Which variance should I use Let $X_1,\ldots X_n \sim Bern(p)$, be random variables with Bernoulli distribution and $x_1,\ldots x_n$ the observed data. This distribution has $\sigma^2$ the variance. Suppose I choose for the parameter $p$ the estimate $\hat{p}=\frac{x_1+\ldots x_n}{n}$. I want to know how the estimator $\overline X_n=\frac{X_1+\ldots X_n}{n}$ fluctuates in order to analyze whether $\hat p$ is a good estimate or not. Then I will find the variance of this estimator (the less variance the better).
Question 1.
All my reasoning is correct so far?
Question 2.
I've seen a bunch of formulas and I don't know why we have so many different formulas for the same concept (variance) and which one I need to choose.
$var(\bar X)=\frac{\sigma^2}{n}=\frac{p(1-p)}{n}$
$var(\bar X) = \frac{s^2}{n}$, where $s=\frac{\sum_{i=1}^n (x_i-\bar X)^2}{n}$
$var(\hat p)=MSE(\hat p)-bias(\hat p,p)= \mathbb E[(p-\hat p)^2]-bias(\hat p,p)$
 A: The $X_{1},...,X_{n}$ variables coming from the $Bernoulli(p)$ and the $x_{1},...,x_{n}$ are realizations of those variables.

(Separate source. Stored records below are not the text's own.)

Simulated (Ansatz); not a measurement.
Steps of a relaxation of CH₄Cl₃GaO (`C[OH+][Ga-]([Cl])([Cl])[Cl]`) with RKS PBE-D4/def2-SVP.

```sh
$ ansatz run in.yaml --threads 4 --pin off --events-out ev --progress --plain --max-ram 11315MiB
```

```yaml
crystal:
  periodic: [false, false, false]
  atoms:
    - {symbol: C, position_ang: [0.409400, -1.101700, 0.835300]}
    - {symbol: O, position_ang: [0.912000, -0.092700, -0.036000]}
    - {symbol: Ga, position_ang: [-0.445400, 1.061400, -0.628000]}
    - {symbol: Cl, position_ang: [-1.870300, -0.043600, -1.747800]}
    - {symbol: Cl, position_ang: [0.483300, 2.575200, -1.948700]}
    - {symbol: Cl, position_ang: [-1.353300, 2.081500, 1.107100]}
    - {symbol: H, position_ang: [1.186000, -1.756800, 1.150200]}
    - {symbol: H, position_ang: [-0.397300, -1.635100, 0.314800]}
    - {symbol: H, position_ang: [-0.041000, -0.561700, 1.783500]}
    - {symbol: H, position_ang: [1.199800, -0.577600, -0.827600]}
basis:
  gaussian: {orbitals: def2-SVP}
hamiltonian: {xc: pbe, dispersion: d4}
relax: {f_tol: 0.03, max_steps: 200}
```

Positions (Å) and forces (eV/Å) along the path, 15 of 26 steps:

The main question is to check how well your $\hat{p}$ estimates the true parameter $p$.
Most frequently we want to check what happens to such assumptions asymptotically as $n\rightarrow \infty$.
So, you define an estimator of the parameter $p$, as
$\bar{X}=\frac{X_{1}+X_{2}+...+X_{n}}{n}$
where it becomes an estimation of $p$, i.e $\hat{p}$, when you plug in the realizations $x_{i}$.
The $var(\bar{X})=\frac{\sigma^{2}}{n}$ is the variance estimation of the $\bar{X}$ when you have knowledge of the true variance of the distribution. You can check that this variance goes to $0$ as you increase your sample.
In case where you do not know the true variance, you have to calculate it through your sample so you have as you wrote $var(\bar{X})=\frac{s^{2}}{n}$
In the last case, might want to check how much, your estimation $\hat{p}$ differs from the true parameter $p$. You can check that by calculating the Mean Square Error $MSE$, which as you noted is equal to the variance plus the bias.
However, $X$ is an unbiased estimator, so the bias term is zero. And from previously you check that variance can be reduced as you increase the number of samples. So, the $MSE$ can be reduced by increasing your sample i.e you get better approximation as you increase your sample.
All, these formulas are connected with the $MSE$ which you can use to check how close you approximate the true parameter $p$, so I guess you have to use everything that it is contained in the $MSE$ formula.